Rabat - Denmark has passed a “burqa ban,” a law making it illegal to wear a “garment that hides the face in public.”
Rabat – Denmark has passed a “burqa ban,” a law making it illegal to wear a “garment that hides the face in public.”
The law, which will take effect August 1, was passed yesterday by an overwhelming majority in the Danish Parliament with 75 votes to 30.
The ban imposes a fine of DKK 1,000 (MAD 1,490) on first time offenders, but the fine increases tenfold after the fourth offense. Notably, the ban will include fake beards and ski masks that cover the face, but will not include clothing such as scarves in cold weather or masks worn on holidays like Halloween.
Several European countries have banned women from wearing burqas or niqabs, including France, Belgium, and Austria. More European and African countries have introduced partial bans, including Spain, Italy, Chad, and Cameroon.
In January 2017, Morocco banned the production and sale of burqas, but the kingdom does not prevent individuals from wearing them in public.

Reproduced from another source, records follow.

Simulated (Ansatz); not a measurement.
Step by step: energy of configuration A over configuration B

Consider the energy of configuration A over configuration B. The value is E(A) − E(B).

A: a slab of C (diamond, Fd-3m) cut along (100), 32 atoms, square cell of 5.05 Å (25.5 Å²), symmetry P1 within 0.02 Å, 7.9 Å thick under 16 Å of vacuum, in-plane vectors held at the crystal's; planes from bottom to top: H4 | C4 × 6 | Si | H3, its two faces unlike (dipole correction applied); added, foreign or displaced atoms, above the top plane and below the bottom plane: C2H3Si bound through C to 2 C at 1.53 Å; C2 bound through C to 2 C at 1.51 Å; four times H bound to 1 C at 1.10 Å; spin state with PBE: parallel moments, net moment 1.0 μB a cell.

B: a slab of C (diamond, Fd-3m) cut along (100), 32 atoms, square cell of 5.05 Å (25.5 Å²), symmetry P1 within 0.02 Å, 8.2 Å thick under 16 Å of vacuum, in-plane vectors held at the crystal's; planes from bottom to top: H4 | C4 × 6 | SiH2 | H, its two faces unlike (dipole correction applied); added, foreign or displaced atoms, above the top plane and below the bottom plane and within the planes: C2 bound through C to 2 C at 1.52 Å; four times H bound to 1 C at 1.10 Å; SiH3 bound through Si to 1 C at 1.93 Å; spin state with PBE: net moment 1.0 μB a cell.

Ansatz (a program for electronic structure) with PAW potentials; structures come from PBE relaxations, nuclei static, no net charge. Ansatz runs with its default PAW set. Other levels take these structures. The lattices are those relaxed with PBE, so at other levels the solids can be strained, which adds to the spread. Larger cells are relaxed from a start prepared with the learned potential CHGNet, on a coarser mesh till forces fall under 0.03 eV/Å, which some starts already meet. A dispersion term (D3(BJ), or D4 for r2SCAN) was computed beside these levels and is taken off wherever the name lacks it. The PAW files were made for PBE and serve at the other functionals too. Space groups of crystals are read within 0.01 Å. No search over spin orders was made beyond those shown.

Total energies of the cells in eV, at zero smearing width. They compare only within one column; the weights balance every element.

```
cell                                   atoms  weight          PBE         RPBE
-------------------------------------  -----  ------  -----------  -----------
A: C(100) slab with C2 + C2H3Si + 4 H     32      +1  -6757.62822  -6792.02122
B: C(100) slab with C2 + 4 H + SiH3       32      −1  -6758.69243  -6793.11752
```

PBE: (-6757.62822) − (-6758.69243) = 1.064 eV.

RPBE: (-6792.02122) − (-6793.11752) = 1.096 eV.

While Denmark’s ban was praised by Danish Justice Minister Søren Pape Poulsen, Amnesty International’s Europe director, Gauri van Gulik, criticized the law’s restriction on freedom of expression.
“If the intention of this law was to protect women’s rights, it fails abjectly. Instead, the law criminalises women for their choice of clothing and in so doing flies in the face of those freedoms Denmark purports to uphold.”